Locations >> Buildings by Neighborhood >> Downtown: Providence Place Mall

Introduction

The construction of the Providence Place Mall was a bold move to revitalize the urban center of the city, create new jobs, and generate tax revenue. The debate that surrounded the development of the mall formed the structure as it exists today. Opened in 1999, the multi-level complex is the centerpiece of the Capital Center Development District meant to enlarge and invigorate Providence.

Mall promoters promised jobs, tax revenues, and the renewal of downtown Providence as a shopping destination. Indeed, Providence did not have a concentration of stores like Nordstrom, Lord and Taylor, The Pottery Barn, Williams-Sonoma, and Eddie Bauer before the opening of the mall. Critics worried that the mall would invite shoppers and pedestrians into the city and then isolate shoppers within its walls.

The largest building in the state, the $500 million mall was a public and private venture in which taxpayers contribute to the mall, allowing the developer to retain the first $6 million in sales tax receipts for twenty years, and the city of Providence would forgive the property tax for 20 years.

The Idea of a Suburban Mall in the City

The introduction of the typically suburban shopping complex to the urban landscape of Providence required architects to fuse the urban and suburban retail shopping models. Usually a sprawling mall is surrounded by acres of parking lots, has only one or two levels. In contrast, the urban shopping environment usually consists of storefronts on a street with pedestrian traffic. The site of the mall is thirteen acres, and so the parking had to be brought into the structure of the mall itself. Additionally, there are seven main floors of retails stores, restaurants, and kiosks and entertainment venues.
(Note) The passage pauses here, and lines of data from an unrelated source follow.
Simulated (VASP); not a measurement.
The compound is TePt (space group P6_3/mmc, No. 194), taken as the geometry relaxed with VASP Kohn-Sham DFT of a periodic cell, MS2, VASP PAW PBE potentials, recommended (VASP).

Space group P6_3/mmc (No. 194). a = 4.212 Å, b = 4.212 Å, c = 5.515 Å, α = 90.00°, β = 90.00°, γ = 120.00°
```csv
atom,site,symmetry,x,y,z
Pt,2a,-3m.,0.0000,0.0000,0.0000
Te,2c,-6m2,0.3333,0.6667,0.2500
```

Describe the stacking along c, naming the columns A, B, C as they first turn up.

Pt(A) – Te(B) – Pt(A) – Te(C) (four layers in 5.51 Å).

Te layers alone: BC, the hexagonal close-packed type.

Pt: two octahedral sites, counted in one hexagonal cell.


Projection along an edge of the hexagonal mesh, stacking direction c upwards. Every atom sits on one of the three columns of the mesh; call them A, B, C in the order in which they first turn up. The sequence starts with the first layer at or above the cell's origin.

Different Voices in the Design

The design of the seven-floor building itself embodies the forces exerted during its creation. The Capital Center Commission envisioned a space that would invite visitors to enter the city and spend time and money there. The developer, Commonwealth Development Group, hoped to build a large profitable mall. Individual retailers strove to create spaces that would maximize sales per square foot. Additionally, individual residents and organizations like the Providence Preservation Society wanted to influence the aesthetics and practicalities of the design. Multiple architects worked on the designs and on individual stores. The struggles of these sometimes contradictory voices physically manifested themselves in the design of the mall.

Leslie A. Gardner, a banker, chaired the Capital Center Commission, which coordinated the interface of the developers, the perservationists, and the public during the design process. The Providence Preservation Society, where Gardner had been president, wanted to ensure that the building retain an urban character, and that the facade would be divided into harmonious sections that might imitate a city block.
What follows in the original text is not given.